Skoczlois v. Vinocour

Decision Date11 July 1917
Citation221 N.Y. 276,116 N.E. 1004
PartiesSKOCZLOIS v. VINOCOUR et al.
CourtNew York Court of Appeals Court of Appeals

OPINION TEXT STARTS HERE

Appeal from Supreme Court, Appellate Division, Third Department.

Proceedings under the Workmen's Compensation Law by Anna Skoczlois to obtain compensation for death of her husband, opposed by Philip Vinocour, employer, and the AEtna Life Insurance Company. Compensation was awarded, and the award affirmed by the Appellate Division, Third Department (162 N. Y. Supp. 1144), and the employer and Insurance Company appeal. Reversed as to Insurance Company and affirmed as to employer.

William H. Foster, of Syracuse, for appellants.

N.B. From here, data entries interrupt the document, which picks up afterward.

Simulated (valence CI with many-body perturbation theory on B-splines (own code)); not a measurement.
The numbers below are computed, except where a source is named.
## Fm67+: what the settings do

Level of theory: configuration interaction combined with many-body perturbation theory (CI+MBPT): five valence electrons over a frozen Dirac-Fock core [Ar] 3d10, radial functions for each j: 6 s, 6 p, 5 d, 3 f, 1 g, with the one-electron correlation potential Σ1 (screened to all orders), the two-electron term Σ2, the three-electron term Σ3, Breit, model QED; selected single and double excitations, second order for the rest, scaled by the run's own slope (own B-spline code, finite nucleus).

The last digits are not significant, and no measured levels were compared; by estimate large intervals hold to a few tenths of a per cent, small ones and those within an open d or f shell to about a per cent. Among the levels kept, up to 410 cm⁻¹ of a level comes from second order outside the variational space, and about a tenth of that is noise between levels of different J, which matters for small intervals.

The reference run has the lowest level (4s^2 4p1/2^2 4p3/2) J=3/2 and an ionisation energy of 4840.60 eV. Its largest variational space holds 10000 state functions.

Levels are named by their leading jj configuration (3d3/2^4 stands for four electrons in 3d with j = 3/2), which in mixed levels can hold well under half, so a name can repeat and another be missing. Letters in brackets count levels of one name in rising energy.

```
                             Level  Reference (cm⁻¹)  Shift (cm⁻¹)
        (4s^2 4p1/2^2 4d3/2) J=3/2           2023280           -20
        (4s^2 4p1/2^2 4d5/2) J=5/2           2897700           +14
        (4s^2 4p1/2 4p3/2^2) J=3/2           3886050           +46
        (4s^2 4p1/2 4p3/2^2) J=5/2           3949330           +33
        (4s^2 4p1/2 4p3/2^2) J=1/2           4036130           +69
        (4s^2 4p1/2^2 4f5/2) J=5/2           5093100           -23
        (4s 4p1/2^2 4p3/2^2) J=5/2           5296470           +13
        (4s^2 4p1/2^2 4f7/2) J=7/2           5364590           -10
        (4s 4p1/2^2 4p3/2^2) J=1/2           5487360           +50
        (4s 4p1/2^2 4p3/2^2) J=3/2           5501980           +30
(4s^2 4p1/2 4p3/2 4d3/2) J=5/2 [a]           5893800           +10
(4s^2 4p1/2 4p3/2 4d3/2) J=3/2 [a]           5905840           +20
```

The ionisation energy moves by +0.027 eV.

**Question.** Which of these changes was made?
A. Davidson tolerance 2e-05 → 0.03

Merton E. Lewis, Atty. Gen. (E. C. Aiken, Deputy Atty. Gen., of counsel), for respondent.

McLAUGHLIN, J.

This appeal is from an order of the Appellate Division, Third Department, affirming an award of the Workmen's Compensation Commission for the death of Stanislaus Skoczlois, husband of the claimant. The appellants contend the order and award should be reversed and the claim dismissed: (1) Because there is no evidence to support the findings of the Commission that Skoczlois died as the result of an accident arising out of and in the course of his employment; and (2) because the policy of insurance had been canceled prior to the accident.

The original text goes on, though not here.